In media production, there has been a lot of talk recently about being on the cutting edge. With AI’s growing abilities, game-engine-powered filmmaking, and the cloud looming over everything. However, it’s hard to ignore the fact, with all these technological advancements, there is a lack of talent to master these tools. Aspiring creators need to be exposed to these tools in a creative space, and allowed to tinker and make mistakes. Only through hands-on exposure can we expect them to gain experience and the necessary skills to enter the media industry.
How University of Gloucestershire Leads The Way in Virtual Production education
At the University of Gloucestershire, students are given access to these advanced tools, as well as the freedom to ideate, create, and iterate. The university has been one of the first partners in the Pixotope Education Program with the goal of ensuring that their students get hands-on experience with the technology and workflows they need to be successful in their careers in Virtual Production. Through the university’s partnership with our Education Program, we hope to see students take charge in a growing industry through the years to come.

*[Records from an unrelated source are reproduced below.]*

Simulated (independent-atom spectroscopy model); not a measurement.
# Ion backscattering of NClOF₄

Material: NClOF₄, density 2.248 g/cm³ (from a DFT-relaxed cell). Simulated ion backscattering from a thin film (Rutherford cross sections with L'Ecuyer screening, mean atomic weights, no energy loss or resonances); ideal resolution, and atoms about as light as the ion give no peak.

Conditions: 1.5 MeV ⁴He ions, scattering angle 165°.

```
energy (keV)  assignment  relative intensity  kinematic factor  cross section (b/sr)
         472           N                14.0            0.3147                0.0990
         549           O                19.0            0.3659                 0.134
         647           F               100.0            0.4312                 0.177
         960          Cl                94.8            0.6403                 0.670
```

Pixotope Hosts Workshop at University of Gloucestershire to Inspire Next-Gen Talent
As part of this partnership, Pixotope hosted an event at the University’s beautiful Park Campus in Cheltenham. A group of students from the Digital Media Course participated in a workshop in which they had the opportunity to create their own small production using the Pixotope Graphics software.
Our event started with lots of behind-the-scenes work. Getting the latest Pixotope suite downloaded onto the university machines, prepping presentations, and rehearsing the workshop.
By the time the day came, we were ready to go in our Pixotope merchandise. The usual introductions were had, and we were off! Our workshop introduced the Digital Media students to Virtual Production as a whole. All the different VP types, from simply using AR graphics to the larger scale LED wall setups. We covered industry-specific workflows through recognizable examples like the Mandalorian, sports content, and K-pop groups. We also dived into the Tracking and Graphics tools Pixotope provides. Our main goal, though, was to get the students to work in groups to create a small VP setup.
Engaged and Creative: Students Get Hands-On with Pixotope
The students learned pretty quickly that while things might be easy to understand when presented to them, actually getting involved in the process is a whole other world. Here, they were very engaged, with lots of questions as the possibilities of what to create opened up in front of them. The room was lively as everyone got a turn to use the Pixotope Platform and supported each other in the troubleshooting process. An advanced corner was cropped out and covered Unreal’s blueprinting pipeline more in-depth. The collaboration in the room mirrored a real-life production meeting, and the students’ creative spirit was able to shine through the more they got comfortable with the software.
The second part of the day consisted of a conference-like session with Pixotope internal and external speakers in which the entire School of Creative Industries could participate. Here, we wanted to shine a light on how constantly evolving and diverse the field of Virtual Production is, and how manifold the career opportunities are. All ways lead to Rome…ehm, virtual production.
Virtual Production Industry Needs Creative and Technical Talent
The discussions covered lots of topics related to the industry, but the main focus was clear: Virtual Production needs talent. It needs creative talent and technical talent. Whereas traditional media creation favors specialization, Virtual Production welcomes skills from everywhere.
Students came up to me personally, wondering how my background in Theatre Scenic Design led to designing for MR technology, as well as asking the traditional university questions of how to find relevant placements. It seemed unrealistic to them that you could just “shift” into this industry. I explained that no matter what your background is in (games, broadcast, theatre, filmmaking, advertising, etc.) there is a place to carve out in the emerging technologies industries.
Our target coming in was inspiring creators. We hope with all the buzz we’ve created from this event, it leads to people being more optimistic about finding their own unique way in the industry.
I look forward to seeing new talent and being shown up by a younger generation of artists, technicians, creatives, programmers, modelers, and every other small facet needed to run a good production.